In my March Madness post a little while ago, I showed the beginnings of taking apart and rebuilding the engine remote. In that post I got as far as taking the remote off the boat. If you followed that at all, you are likely wondering why I let things sit after that. Truth is I am waiting for parts to come in from some warehouse in Florida.
Back then though I promised to pick up where I left off and give a look at what went wrong with the remote. To that end, here we go.
Most of the workings of the remote are hidden in the quarter-berth, with only the handle and the cables exposed outside the boat. The portion of remote inside the boat looks like this:
As you can see at the back of that pic, the cables that connect the remote to the throttle and shifter exit at the back of the fixed unit to push and pull at the controls on the outboard.

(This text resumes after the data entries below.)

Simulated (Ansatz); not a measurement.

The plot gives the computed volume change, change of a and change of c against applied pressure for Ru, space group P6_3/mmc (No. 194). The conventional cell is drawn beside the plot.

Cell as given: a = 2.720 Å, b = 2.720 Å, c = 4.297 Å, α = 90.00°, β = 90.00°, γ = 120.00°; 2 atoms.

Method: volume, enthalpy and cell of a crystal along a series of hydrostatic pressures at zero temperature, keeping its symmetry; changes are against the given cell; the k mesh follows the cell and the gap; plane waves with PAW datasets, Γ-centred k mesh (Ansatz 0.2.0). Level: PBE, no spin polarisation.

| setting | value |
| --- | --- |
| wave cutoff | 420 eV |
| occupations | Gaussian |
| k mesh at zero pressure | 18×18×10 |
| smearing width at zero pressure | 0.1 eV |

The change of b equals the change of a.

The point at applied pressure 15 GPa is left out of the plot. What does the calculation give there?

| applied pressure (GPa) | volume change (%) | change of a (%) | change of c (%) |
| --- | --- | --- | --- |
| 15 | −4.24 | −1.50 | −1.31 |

Looking closely, you can see that one of the cables has frayed badly, in fact the casing for the cable has failed completely. That cable is the shift cable, which I imagine was stressed when a stray nut was preventing the engine from shifting into reverse earlier in the season. Replacement cables are now on their way from Florida as mentioned above.
I took another photo of the cables to give a feel for the failure.
Of course it held together until we were coming down the fairway a little hot and I really needed reverse badly. I didn't get reverse, but with the right swear words, and a little help from dock neighbours, we managed to get the boat parked without any damage.
In order to remove the cables from the shifter, you have to open the shifter up, which is easy enough since only 3 bolts hold it together.
Inside, the shift mechanism is on one half of the clam shell casing, and the throttle is on the other. Everything is very dry, so I plan on lubing all the moving parts with a good synthetic grease that has been floating around since my mountain biking days.
So the first side of the gizmo is the throttle mechanism.
The way the throttle remote works is that the handle rotates a centre pin which has a cam attached to it. The cam moves a slider up and down a groove to give limits to the movement. This defines full throttle in forward and reverse. The cam also slides against an arm which extends to apply pressure to the cable. The cable then opens and closes the throttle at the engine.
The other side of the remote is the shift mechanism.
Based on the same centre pin, which attaches to the handle in the cockpit via a bunch of splines on the hub, the shifter is about equal in its simplicity. The small spring on the right of the photo presses a plastic slider into detents that define forward, neutral, and reverse. the bright silver button at the bottom of the photo is the cable attachment. When the lever is rotated, the cam moves between gears, the detents engage, and the cable is pushed or pulled to shift gears at the engine.
Now that we've seen inside the shifter, we'll have to wait for the new cables to arrive and see if it all works once it gets reassembled in the boat. According to the folks in Florida, that should be any time now.